China’s digital yuan and payment apps Alipay and WeChat Pay were not competitors, Mu Changchun, the director general of the digital currency research institute at the People’s Bank of China (PBOC), said on Friday.
China is poised to become the first major economy to launch a sovereign digital currency, with the PBOC conducting digital yuan trials in several cities, including Shanghai.
“The digital currency [issued by the central bank] is money,” he told a panel discussion at the Lujiazui Forum in Shanghai. “Digital wallets are carriers that offer the IT infrastructure to support the use of this currency,” he said.
Mu’s statements are being viewed as soothing any concerns about competition between the central bank’s digital currency and e-payment systems owned and operated by privately held fintech giants. Alipay and WeChat Pay, defined as third-party payment service providers in China, are used by nearly all mainland Chinese smartphone users to conduct transactions on a daily basis.

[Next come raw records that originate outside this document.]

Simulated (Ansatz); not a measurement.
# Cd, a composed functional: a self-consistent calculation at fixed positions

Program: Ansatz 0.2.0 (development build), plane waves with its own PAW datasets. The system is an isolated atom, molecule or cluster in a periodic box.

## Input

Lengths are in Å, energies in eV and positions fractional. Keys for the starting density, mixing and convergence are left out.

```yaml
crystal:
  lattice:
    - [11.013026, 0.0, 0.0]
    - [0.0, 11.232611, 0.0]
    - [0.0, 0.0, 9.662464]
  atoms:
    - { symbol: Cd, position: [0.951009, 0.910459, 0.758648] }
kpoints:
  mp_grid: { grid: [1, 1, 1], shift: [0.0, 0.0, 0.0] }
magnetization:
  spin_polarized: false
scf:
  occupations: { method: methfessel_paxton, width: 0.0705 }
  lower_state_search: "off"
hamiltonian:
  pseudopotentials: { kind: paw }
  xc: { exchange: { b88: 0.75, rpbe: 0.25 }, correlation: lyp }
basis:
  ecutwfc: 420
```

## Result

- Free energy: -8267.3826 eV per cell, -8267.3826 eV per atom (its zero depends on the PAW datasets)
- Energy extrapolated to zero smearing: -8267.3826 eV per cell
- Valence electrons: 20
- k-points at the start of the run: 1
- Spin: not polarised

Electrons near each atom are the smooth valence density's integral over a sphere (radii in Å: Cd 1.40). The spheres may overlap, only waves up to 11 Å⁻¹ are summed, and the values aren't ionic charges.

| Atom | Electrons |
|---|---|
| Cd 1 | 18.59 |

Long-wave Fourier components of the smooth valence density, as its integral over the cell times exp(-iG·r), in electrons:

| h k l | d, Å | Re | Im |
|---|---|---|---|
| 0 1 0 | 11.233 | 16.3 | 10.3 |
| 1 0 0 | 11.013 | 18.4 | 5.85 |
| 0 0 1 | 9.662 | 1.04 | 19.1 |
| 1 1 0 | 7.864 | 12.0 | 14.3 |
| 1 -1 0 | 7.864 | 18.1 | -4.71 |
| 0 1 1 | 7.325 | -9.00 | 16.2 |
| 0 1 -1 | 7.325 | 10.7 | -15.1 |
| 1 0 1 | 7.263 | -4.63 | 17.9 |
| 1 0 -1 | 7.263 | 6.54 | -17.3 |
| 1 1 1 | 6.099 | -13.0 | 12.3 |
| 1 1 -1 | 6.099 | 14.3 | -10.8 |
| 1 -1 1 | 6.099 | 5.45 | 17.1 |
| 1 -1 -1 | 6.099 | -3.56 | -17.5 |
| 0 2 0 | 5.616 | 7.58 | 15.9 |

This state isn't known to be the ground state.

Mu said that Alipay, owned and operated by Ant Group, and WeChat Pay, owned and operated by Tencent Holdings, would facilitate the use and circulation of the digital yuan, rather than rival it.
Signage for the digital yuan at a supermarket in Beijing. Photo: Bloomberg
Mu was “clarifying the role of the digital currency, which is a sovereign currency,” said Wang Feng, chairman of the financial services firm Ye Lang Capital in Shanghai. “The third-party payment services, although widely used, are recognised as financial service providers and they will be subject to the central bank’s oversight.”
Beijing plans to implement a wider roll-out of its e-yuan programme at the Beijing Winter Olympics in February next year. But consumers’ response to the digital currency during a trial run was lukewarm, as they are accustomed to Alipay and WeChat Pay.
In April, Beijing added six more regions to its trial for the digital yuan, officially known as the Digital Currency Electronic Payment (DCEP), expanding the scope of the test to 11 pilot areas and cities. DCEP is already one of the most advanced central bank digital currency initiatives in the world, with more than 2 billion yuan (US$313 million) spent by Chinese consumers in about 4 million transactions at shops, restaurants and certain online platforms.
Zhou Xiaochuan, a former PBOC governor, said efforts to digitise the yuan would help to increase its international status, even though the digital yuan has not been designed to replace the US dollar.
Beijing began taking a harsh stance on cryptocurrencies in 2017, ordering all online platforms to halt virtual currency issuances immediately. Bitcoin is now illegal in China.
Ant Group is the affiliate of e-commerce giant Alibaba Group Holding, which owns the South China Morning Post.